Sunday 27 May 2012

Back in the arena: "Barbaric Genius"


Barbaric Genius forms a brisk profile of John Healy, the Irish author of The Grass Arena - a major literary success at the turn of the 1990s, chronicling the author's time on the streets of London as a vagrant and alcoholic, his time in prison, and his subsequent rehabilitation, sparked by a growing interest in chess. There is evidence enough that Healy has lived the life: though the director, Paul Duane, meets up with the author just as The Grass Arena is set for reprint as a Penguin Modern Classic, the more telling material comes in the downtime, away from the promotional circuit. Here we find Healy either poring over manuscripts in his poky flat (proof that publication doesn't automatically guarantee you a place in the Hampstead hills) or pounding the streets of North London in the snow and drizzle, pointing out where he'd make his shelter for the night if he found himself homeless today. Clearly, the precariousness of the writer's former existence has stayed with him: the chess, yoga and meditation with which Healy now fills his days seem like a quest for stillness after all those years of vagrancy and throwing punches.
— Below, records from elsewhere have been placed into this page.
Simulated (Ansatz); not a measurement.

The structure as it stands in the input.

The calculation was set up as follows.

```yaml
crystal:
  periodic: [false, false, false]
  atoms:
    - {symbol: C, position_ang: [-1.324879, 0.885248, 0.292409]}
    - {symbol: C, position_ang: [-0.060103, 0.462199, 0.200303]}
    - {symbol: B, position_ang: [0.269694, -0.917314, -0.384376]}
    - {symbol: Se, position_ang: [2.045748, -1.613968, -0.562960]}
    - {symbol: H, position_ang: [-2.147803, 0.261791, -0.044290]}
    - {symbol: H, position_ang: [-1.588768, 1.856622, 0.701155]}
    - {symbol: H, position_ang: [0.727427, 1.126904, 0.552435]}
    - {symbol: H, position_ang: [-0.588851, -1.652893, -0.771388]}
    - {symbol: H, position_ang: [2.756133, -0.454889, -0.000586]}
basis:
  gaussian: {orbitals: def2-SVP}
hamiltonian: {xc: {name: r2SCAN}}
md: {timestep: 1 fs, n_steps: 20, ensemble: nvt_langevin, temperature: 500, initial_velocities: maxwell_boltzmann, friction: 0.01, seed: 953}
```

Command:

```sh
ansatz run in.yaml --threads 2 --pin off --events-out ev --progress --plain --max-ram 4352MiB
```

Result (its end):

Healy probably wouldn't describe himself as such, but he's a prickly, obsessive, innately compelling personality, one who prefers not to be filmed in cabs, because he reckons it sends out the wrong image, and more generally treats being in front of the camera as an experience akin to being interrogated, because he still can't entirely be sure he isn't being fitted up. Duane adopts an understandably respectful line of inquiry: an early montage of outtakes and off-camera remarks reveals just how unwilling Healy was to go into certain aspects of his life. Yet the light, playful sparring between filmmaker and subject generates sudden flurries of information, gobbets of interest: on the appeal of chess among old lags (that it's a formalised variant of breaking-and-entering, and you have all the time you have left to serve in which to master it), the deleterious effects of alcoholism, and - most fascinatingly - on the clash of personalities that ended Healy's relationship with his first publishers Faber & Faber. Barbaric Genius gets to this material late in the day, but it goes to the snobbishness and social prejudice that still exists at the heart of the London literary scene; the film is a piquant reminder of a figure first cheered by the establishment for who he was, then cursed and cast out for the very same thing.

Barbaric Genius is on selected release.